We lost our kitchen, we lost our heart

Report and pictures by: 
Gavin Foo
Gary Goh

From Clementi Road, the drab kampung-style place is hardly noticeable – except that customers have travelled from all over the island just to sample Union House’s famous paper-wrapped chicken. According to Mr Chia, the rustic restaurant had served customers for about 50 years, and he had been at the helm since he was 25.

His father, Mr Chia Sek Hong, started as a chicken farmer in 1953. The restaurant was started in the 1960s when his father’s friend suggested cooking and selling a chicken dish, since the chickens they reared looked plump and juicy.

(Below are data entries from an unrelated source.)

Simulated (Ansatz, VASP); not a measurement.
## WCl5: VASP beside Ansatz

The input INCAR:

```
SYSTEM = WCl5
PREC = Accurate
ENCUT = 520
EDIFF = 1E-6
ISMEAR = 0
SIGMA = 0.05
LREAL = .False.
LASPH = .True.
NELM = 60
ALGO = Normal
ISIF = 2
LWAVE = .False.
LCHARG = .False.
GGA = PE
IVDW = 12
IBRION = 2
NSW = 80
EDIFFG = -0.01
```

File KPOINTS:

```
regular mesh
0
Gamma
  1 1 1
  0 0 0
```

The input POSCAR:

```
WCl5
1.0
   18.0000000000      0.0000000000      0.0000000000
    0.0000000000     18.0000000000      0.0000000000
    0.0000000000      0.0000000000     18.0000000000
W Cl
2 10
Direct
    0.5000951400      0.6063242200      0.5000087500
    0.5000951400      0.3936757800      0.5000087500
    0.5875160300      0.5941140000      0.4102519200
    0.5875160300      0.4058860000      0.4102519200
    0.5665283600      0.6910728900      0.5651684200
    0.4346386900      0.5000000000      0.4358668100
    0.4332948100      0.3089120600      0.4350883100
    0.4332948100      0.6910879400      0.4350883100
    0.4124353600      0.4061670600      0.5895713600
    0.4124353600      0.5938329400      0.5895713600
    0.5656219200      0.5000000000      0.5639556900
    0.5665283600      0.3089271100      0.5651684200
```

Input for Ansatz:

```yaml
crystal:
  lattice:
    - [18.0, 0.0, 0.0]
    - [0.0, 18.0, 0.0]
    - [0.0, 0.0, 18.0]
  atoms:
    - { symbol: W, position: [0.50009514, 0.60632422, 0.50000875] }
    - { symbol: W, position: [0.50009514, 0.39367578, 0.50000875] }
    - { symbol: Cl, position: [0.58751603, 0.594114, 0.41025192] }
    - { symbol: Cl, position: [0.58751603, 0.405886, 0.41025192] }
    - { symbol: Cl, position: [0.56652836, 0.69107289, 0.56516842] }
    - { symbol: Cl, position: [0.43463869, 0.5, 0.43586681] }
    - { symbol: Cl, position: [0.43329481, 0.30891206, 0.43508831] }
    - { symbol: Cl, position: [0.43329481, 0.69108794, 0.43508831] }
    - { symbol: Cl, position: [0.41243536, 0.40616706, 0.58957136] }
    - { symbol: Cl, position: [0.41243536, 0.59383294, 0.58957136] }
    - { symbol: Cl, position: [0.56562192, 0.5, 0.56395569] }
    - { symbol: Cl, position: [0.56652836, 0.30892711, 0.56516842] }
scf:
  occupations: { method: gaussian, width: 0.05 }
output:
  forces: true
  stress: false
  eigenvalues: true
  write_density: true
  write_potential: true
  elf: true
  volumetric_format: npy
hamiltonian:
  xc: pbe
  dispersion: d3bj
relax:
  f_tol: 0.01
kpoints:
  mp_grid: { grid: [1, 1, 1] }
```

By the 1970s, their signature paper-wrapped chicken had clinched several international awards. Unfortunately for Mr Chia and Union Farm’s legion of fans, the plot of land that the restaurant’s kitchen is built on belongs to their neighbour, the Singapore Institute of Management (SIM), and it needs the land back to expand its campus.

When Mr Chia’s father began building the restaurant after leasing the land from a friend in the 60s, the kitchen crossed over the property line into the neighbouring plot. That plot was later sold and taken over by SIM, according to Mr Chia. He declined to reveal what they’ve been paying in rent over the years. The sadness was palpable when we visited on the last day of operations.

“This eating house is essentially a big part of our lives. Without the kitchen, the eating house and our livelihood is at stake,”Mr Chia said in Mandarin. “The kitchen is as important as our heart. Without a heart, the human body cannot function.” The 10 part-time and full-time employees were also upset. “We treat them like a family and they treat this place like a home,” said Mr Chia’s elder sister, Madam Margaret Chia-Kearns, 64, who lives in England but visits the restaurant occasionally.

“They are sad that they have to look for jobs elsewhere.” Customers, too, were feeling nostalgic. Two Japanese women in their 30s hugged Mr Chia as a goodbye gesture. “This shows that people are still appreciating our dishes,”Mr Chia said.

A few days later, we caught up with him as he was combing through the remnants of his kitchen – the sadness still etched into his features as he salvaged some equipment. Mr Chia is not giving up with out a fight. He will be applying for permits to build a new kitchen next to the dining hall. If that does not work, he says, he will try to keep the restaurant going somewhere else nearby.